At the beginning of the year, Black Hawk College officials made plans to cut 17 full-time employees due to a lack in state funding.
On February 23rd, teachers spoke out to the Board of Trustees after the final arrangements were made in making cuts that will go into effect at the end of the spring semester. Per Black Hawk college president, Dr. Betty Truitt, “this is the third phase of cuts.”
The first phase of cuts was made “back in 2015, in our small business development center out by South Park mall.”
The second phase of cuts were made at East Campus in Kewanee, when the men’s and women’s basketball teams were eliminated, along with the women’s volleyball team. These athletic programs were cut because “we did not have facilities that were Black Hawk College owned, so we were paying rental fees, and cleaning fees,” said Dr. Truitt.
“Here at the Quad Cites Campus, our athletic director (Gary Huber), has put together a very large budget plan for the athletics area, and many of those students (athletes), only get partial scholarships, so we are running our athletic programs at a profit, and it adds a lot to our enrollment numbers.”
State funding is simply not available like it was in the past. Vice president of finance and administration, Steve Frommelt said, “The state funding that we normally receive for the school was cut down by 6 million dollars in 2016, and 4 million dollars in 2017. “
“We would have had to have raised tuition 60 plus dollars per credit hour to cover the absence in state funding.”
One of the departments that was hit the hardest by this was the art department, and many people were left wondering how specific programs and professors were selected. According to Dr. Truitt, these were instructional decisions coming up from the five point six committee (includes both administration and faculty members), which has been meeting for months, with input from the deans and the vice president of instructions.
“In times of budget crisis some of those plans had been laid, this has been in discussions for quite some time with that committee which involves both faculty and administration.”

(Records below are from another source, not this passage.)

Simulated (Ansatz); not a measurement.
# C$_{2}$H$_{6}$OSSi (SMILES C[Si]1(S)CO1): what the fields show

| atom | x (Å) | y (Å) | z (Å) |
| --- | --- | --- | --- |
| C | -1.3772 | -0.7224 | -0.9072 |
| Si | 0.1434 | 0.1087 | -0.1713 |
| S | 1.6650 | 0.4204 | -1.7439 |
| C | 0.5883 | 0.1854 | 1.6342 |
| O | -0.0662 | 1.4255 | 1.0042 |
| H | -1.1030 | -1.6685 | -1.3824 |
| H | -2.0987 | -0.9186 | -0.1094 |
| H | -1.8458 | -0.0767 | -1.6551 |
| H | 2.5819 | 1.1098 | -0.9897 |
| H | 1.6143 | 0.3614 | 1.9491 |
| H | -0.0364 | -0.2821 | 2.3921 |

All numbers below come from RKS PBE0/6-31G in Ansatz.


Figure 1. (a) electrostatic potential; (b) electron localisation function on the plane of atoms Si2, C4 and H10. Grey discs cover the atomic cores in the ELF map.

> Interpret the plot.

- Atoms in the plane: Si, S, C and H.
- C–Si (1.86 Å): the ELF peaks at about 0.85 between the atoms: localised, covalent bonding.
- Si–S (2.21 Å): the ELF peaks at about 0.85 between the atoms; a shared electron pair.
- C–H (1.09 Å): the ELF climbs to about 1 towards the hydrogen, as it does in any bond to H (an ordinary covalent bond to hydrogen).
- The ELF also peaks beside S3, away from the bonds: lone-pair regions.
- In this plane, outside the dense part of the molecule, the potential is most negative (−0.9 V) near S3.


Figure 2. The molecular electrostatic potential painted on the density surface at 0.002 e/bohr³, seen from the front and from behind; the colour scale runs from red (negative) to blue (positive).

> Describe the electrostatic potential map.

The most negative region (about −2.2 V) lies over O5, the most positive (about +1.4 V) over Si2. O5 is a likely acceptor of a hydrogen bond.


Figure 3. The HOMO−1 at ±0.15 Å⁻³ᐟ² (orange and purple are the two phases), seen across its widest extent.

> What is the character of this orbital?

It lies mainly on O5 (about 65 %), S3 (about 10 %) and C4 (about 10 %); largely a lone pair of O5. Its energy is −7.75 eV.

Board of Trustees member, Douglas Strand said, “These are not decisions that we like to make, and while a lot of people want to put the blame on us, it really comes down to the state not having enough money.”
“With how much money we have lost there is nothing else we can do, and unfortunately we are left to make business decisions that have a negative impact on people’s lives.”
The programs that have been cut will no longer be available to future students at Black Hawk, but students that were lucky enough to already be enrolled in these programs will get to finish them.
As for the possibility of the programs returning someday, Dr. Truitt said, “As soon as budget funding comes through it would depend on the amount and consistency of (funding) before the programs would be considered for reinstatement.”
The state of Illinois has been without a budget now for more than 600 days in a row.
There are ways that this could be prevented from happening again. Make a call to our state representatives, senators, or even Bruce Rauner himself, and tell them why you think state run community colleges should receive more funding. If state funding continues to fall at this rate, then this may not be the last time that we see cuts that hurt our school.